Few British-period works of military architecture manage to
exert such a commanding presence, as well as a sense of solidity
and domineering invincibility, as Fort Mosta (or Musta as it was
officially referred to by the British military).
Occupying a central position along the escarpment of the Great
Fault, Fort Mosta (Naxxar , Malta)
was the most strategically-placed land fort on the system of
inland defenses known collectively as the Victoria Lines. The
Fort’s designation as a ‘land fort’, its strategic location
roughly in the center of the North-West front (later renamed the
Victoria Lines), and the topography of the site on which it was
built, were all to dictate both its structural shape and form
and its defensive role (and, hence the nature of its armaments
with which it was to be equipped).
Fort Mosta was originally designed as one of three isolated
strongholds on the North-West Front. This was a defensive
position adopted by the British military and intended to divide
Malta into two parts, concentrating the fortified assets along
the line of a natural fault cutting across the width of the
island. The fort occupied the cliff face on the spur of land at
the mouth of Wied il-Ghasel and was apparently built (according
to available documentation and some archaeological evidence) on
the site of a Bronze Age citadel and village.
Like most of the forts of this period, late in the history of
fortification, the design of Fort Mosta was tailored around its
perceived role, and the armament considered suitable for the
task. Initially, this was to consist of seven 64-pdr smooth-bore
muzzle loading guns mounted inside protective vaulted casemates.
Seven other guns proposed to be installed on disappearing
carriages were, however, never mounted. Like most of the
first-generation British forts of the 1870s, Fort Mosta was
constructed from a hybrid combination of masonry, hewn rock,
earth, and cast-in-place mass concrete elements.
Undeniable, the most structurally imposing and defining feature
of Fort Mosta is its keep. Considering its comparatively large
size and its many casemated gun emplacements, the keep at Fort
Mosta can easily pass off as a veritable fortress in its own
right. The structure was actually the original fort and only
became a ‘keep’ at a later stage in the design process when the
outer detached ward, or battery, was thought necessary and
grafted onto the position to give it its present shape.
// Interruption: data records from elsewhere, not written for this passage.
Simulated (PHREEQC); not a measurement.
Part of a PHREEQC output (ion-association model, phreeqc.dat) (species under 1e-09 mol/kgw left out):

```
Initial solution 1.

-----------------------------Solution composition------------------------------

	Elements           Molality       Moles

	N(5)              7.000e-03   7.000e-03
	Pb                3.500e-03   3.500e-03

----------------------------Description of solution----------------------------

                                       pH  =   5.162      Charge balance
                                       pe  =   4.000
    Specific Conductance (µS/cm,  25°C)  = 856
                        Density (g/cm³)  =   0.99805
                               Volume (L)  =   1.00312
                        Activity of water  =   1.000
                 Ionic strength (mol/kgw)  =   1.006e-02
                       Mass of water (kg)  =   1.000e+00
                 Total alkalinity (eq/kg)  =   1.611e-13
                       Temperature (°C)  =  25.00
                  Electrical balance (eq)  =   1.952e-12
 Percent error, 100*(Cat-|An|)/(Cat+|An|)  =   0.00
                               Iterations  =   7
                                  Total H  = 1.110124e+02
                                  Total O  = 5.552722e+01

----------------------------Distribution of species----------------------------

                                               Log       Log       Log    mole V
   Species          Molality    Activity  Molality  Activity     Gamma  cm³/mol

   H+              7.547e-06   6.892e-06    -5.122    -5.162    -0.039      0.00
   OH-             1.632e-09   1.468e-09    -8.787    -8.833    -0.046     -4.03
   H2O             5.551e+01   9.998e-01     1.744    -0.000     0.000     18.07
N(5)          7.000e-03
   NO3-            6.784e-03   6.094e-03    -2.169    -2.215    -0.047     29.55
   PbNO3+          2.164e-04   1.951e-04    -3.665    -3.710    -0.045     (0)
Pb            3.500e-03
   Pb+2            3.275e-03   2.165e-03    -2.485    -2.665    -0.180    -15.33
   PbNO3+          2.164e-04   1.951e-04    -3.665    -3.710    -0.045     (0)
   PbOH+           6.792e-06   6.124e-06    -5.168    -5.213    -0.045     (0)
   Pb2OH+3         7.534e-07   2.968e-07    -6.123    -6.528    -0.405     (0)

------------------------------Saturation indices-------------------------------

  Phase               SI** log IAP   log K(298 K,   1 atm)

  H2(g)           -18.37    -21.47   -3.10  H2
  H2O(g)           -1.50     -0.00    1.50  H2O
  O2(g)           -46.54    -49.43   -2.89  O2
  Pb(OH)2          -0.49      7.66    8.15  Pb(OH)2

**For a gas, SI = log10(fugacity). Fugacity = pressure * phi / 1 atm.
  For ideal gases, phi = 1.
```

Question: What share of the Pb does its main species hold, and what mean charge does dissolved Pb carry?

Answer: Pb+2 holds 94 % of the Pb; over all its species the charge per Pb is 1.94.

The main defensive elements of the Fort Mosta keep were its
enveloping ditch, which isolated the keep from the outer
enceinte and also from the mainland to the rear, and three
counterscarp musketry galleries which provided the necessary
enfilading fire, and were linked to the keep by means of an
underground tunnel. Entrance into the keep was through a main
gateway situated in the middle of the south face and this led
directly into a spacious central courtyard. The gate was served
by a Guthrie rolling drawbridge, which hasn’t survived, and was
flanked by a small defensive musketry position containing three
loopholes.
With the abandonment
of the Victoria Lines as an inland defensive position during the
early years of the 20th century, Fort Mosta lost most of its
military value, unlike the other two forts on the Victoria
Lines, which were retained in use in a coastal defense role. By
1940, the fort was being used simply as a munitions depot, a
role which it has continued to fulfill to the present day.